Posted August 22, 2011
I simply don't get it.
Do the developers not want people to play this game? It's like the game refuses to be enjoyed.
The Set-up
First of all: the set up process. Go to GOG, buy game, be asked to download 9 separate parts? What? Uh okay, I guess I'll have to use this GOG downloader? I wait for ages.... Yay! It finally says 2 minutes remaining. I'll just go make myself a snack and get ready for some awesome RPG fun! Oh wait, it now says it needs to combine and verify the download first. How long is this going to take? Who knows? The program clearly doesn't.
So I go off and do something else, check back on the GOG downloader and notice that it's actually completed. That's odd, I'm pretty sure I told it to begin installing immediately and yet nothing happened. Guess I'll launch the install manually? No wait, it actually did start installing, and decided to put the window-with-no-titlebar behind everything else, where I can't see it.
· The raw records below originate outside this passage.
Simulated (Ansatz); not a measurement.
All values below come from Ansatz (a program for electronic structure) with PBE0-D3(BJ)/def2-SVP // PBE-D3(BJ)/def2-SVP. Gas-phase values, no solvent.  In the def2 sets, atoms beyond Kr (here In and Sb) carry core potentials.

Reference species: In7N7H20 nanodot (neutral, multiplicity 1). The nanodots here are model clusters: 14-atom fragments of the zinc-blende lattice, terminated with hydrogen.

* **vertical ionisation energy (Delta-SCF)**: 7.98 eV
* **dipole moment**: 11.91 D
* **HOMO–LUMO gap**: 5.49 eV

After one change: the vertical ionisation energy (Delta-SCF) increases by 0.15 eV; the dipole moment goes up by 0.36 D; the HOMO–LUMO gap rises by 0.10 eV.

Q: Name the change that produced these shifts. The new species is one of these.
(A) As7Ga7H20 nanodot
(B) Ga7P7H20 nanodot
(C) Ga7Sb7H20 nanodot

Oh look. It's verifying the data *again*. Right after the GOG downloader already did. Really guys? Was it that hard to add a /noverify pass-through here? I press "Skip", confirm that I actually want it to skip, and it decides to start verifying again. WTF? Skip again. And now wait an unspecified amount of time for the game to actually install. And then, after it is super-super-serious about the installation really really being done, it adds one more step: ACTIVATION! From the people who put "NO DRM!!!" on all their sales material.
Is this really so hard to grok? The purpose of a progress bar is to convey how long a process is going to take, and how much work has been completed. If you throw up a series of progress bars to a user without any context about what else is going to happen, the progress bar is useless. You may as well put a little spinner on there and say "Who the fuck knows?", because that's how much useful information you're conveying. The delivery and installation process of Witcher 2 is completely broken from this point of view.
Look at how Steam does this: Click install. Wait for download to complete. Press play.
The Launch
So after waiting about three times as long as expected, the game has finally ended up on my hard drive in a 'playable' form. Let's try it out!
Oh look it's a logo sequence for GOG.com.... and an identical one for nVidia.... and an identical one for all the tech..... and another identical one.... and another identical one. Wow. Could you show any more contempt for the gamer? You're not even pretending to make these logo sequences interesting. And I have to skip each one separately every time I start the game, forcing me to hear the same half second of audio 5 times?
Jeez. And oh, it runs like shit. Because the game decided that 1920x1200 is an excellent resolution for a laptop GPU. So now I have to go tweak all the settings. Unfortunately, I have to sit through 10 minutes of slide-show dialogue before I get to an interactive section, i.e. the part where I can actually verify if the game is playable at these settings.
The Opening
5 restarts and 25 logo skips later I've finally found some settings that work somewhat fluidly. Unfortunately, I've had to turn down the resolution, so most of the on screen text is now barely readable. Appparently someone still hasn't heard of gamma-correct font anti-aliasing. Nice job.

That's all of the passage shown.